Enabling Edge-Cloud Video Analytics for Robotics Applications

Yiding Wang and Weiyan Wang (Hong Kong University of Science and Technology, Hong Kong); Duowen Liu (Hong Kong University of Science & Technology, Hong Kong); Xin Jin (Peking University, China); Junchen Jiang (University of Chicago, USA); Kai Chen (Hong Kong University of Science and Technology, China)

0
Emerging deep learning-based video analytics tasks demand computation-intensive neural networks and powerful computing resources on the cloud to achieve high accuracy. Due to the latency requirement and limited network bandwidth, edge-cloud systems adaptively compress the data to strike a balance between overall analytics accuracy and bandwidth consumption. However, the degraded data leads to another issue of poor tail accuracy, which means the extremely low accuracy of a few semantic classes and video frames. Autonomous robotics applications especially value the tail accuracy performance but suffer using the prior edge-cloud systems.

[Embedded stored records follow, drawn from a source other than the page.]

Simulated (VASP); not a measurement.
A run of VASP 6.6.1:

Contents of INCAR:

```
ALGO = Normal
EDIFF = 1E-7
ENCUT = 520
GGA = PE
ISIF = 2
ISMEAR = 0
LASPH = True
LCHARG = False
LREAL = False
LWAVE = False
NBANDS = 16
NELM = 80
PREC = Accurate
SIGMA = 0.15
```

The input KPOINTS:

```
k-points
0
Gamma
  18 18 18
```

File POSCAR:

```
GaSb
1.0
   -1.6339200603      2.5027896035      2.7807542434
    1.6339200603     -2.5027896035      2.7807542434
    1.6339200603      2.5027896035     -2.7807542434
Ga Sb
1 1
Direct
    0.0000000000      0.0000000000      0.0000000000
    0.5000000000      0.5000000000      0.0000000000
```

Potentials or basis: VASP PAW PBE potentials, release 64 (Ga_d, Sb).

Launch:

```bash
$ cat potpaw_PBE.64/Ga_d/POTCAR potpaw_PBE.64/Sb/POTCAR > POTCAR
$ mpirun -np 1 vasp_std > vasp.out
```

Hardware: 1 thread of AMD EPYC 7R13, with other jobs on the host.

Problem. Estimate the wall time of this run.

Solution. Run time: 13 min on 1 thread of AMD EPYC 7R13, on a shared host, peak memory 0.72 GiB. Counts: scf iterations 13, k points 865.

We present Runespoor, an edge-cloud video analytics system to manage the tail accuracy and enable emerging robotics applications. We train and deploy a super-resolution model tailored for the tail accuracy of analytics tasks on the server to significantly improves the performance on hard-to-detect classes and sophisticated frames. During online operation, we use an adaptive data rate controller to further improve the tail performance by instantly adjusting the data rate policy according to the video content. Our evaluation shows that Runespoor improves class-wise tail accuracy by up to 300%, frame-wise 90%/99% tail accuracy by up to 22%/54%, and greatly improves the overall accuracy and bandwidth trade-off.